Leaving aside that the *proper *thing to do is to introduce the appropriate repeal legislation, instead of this passive-aggressive acting-out, just what sort of “steamrolling” do you think the consumer protection agency would/will do? Are you referring to it perhaps interfering with the short-term financial interests of the Republicans’ patrons and sponsors, or do you mean something else?
I forgot one word. This clearly makes my statement invalid. :rolleyes: Let’s try this again…
“The idea that both sides of the issue are equivalent is quite often entirely a farce. And you know what? This is a case where we have documented evidence of obstructionism. Not preventing steamrolling, obstructionism. You know how I know this? From the article on the OP!”
Yeah, I’m mad. Stupidity pisses me off.
As does willful ignorance and a commitment to twisting factual information to fit a parochial world view. They KNOW that the Republicans are abusing the filibuster. They don’t care.

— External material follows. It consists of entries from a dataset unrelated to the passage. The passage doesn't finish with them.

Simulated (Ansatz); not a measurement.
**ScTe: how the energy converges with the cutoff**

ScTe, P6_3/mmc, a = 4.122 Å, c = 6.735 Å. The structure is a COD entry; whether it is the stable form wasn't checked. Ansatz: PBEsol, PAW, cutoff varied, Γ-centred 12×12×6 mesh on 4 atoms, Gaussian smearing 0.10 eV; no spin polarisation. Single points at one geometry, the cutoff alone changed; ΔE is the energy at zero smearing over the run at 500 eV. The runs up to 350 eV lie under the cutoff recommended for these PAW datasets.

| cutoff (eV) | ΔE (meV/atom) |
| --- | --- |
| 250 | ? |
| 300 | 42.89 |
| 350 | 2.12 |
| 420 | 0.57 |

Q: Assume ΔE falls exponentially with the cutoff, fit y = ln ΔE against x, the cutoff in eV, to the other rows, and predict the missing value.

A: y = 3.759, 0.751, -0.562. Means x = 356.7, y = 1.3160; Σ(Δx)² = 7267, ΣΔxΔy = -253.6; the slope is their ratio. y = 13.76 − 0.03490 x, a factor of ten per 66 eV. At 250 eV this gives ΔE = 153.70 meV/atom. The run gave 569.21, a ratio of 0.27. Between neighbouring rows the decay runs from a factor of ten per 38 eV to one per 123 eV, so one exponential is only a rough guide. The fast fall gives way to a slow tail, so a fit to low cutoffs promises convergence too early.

Yes. Democrats “abused” it. Now Republicans are “abusing” it. As soon as Democrats lose their majority in the Senate, they will be “abusing” it again.
In what way did the Democrats “abuse” it?
With no other way to block confirmation, the Senate Democrats started to filibuster judicial nominees. On February 12 2003, Miguel Estrada, a nominee for the D.C. Circuit, became the first court of appeals nominee ever to be filibustered.[12] Later, nine other conservative court of appeals nominees were also filibustered. These nine were Priscilla Owen, Charles W. Pickering, Carolyn Kuhl, David W. McKeague, Henry Saad, Richard Allen Griffin, William H. Pryor, William Gerry Myers III and Janice Rogers Brown.[13] Three of the nominees (Estrada, Pickering and Kuhl) withdrew their nominations before the end of the 108th Congress.
And that compares *unfavorably *with the Republicans’ practice of not even letting Clinton’s judicial nominees even come up for a vote? :dubious: Try a little harder. And you do need some lessons in drawing false equivalences more credibly.
Will you reply to the question about what sort of “steamrolling” you expect the consumer protection agency to do, or won’t you?
I never looked at it. That’s not the point. Some Republicans think that they were being steamrolled by the creation of the agency (just like some Democrats thought they were being steamrolled by appointing all those judges during Bush era). So they used (or “abused” if you prefer) the filibuster the prevent being steamrolled.
You asked for an example of Democrats using (or “abusing” if you prefer) the filibuster. You got it. Don’t complain.
I dunno about him, but I would love to see an example in the last 40 years when a Democrat abuse of the system wasn’t a roughly equivalent tit-for-tat retaliation for something the Republicans did last time they had the majority.
I have much less sympathy for the party who STARTS playing rough.
what is this, a kindergarten playground?
And you have no idea why they would do that? You’re supporting the childish methods your party is using to stop it, but you don’t know why?
Of course you do; you just can’t admit it, perhaps not even to yourself. Now try a little responsibility here, and recognize if you can’t honestly answer a question honestly and respectably then the problem is entirely yours. This indeed is not kindergarten.
The “why” is not relevant to the subject matter. I also had no idea “why” Democrats objected to all those Bush federal judiciary appointments. Do you? Without googling?
Why? Because they wanted to, so they did.
And do you know what Senate Republicans had to say about it at the time? Let’s see, shall we?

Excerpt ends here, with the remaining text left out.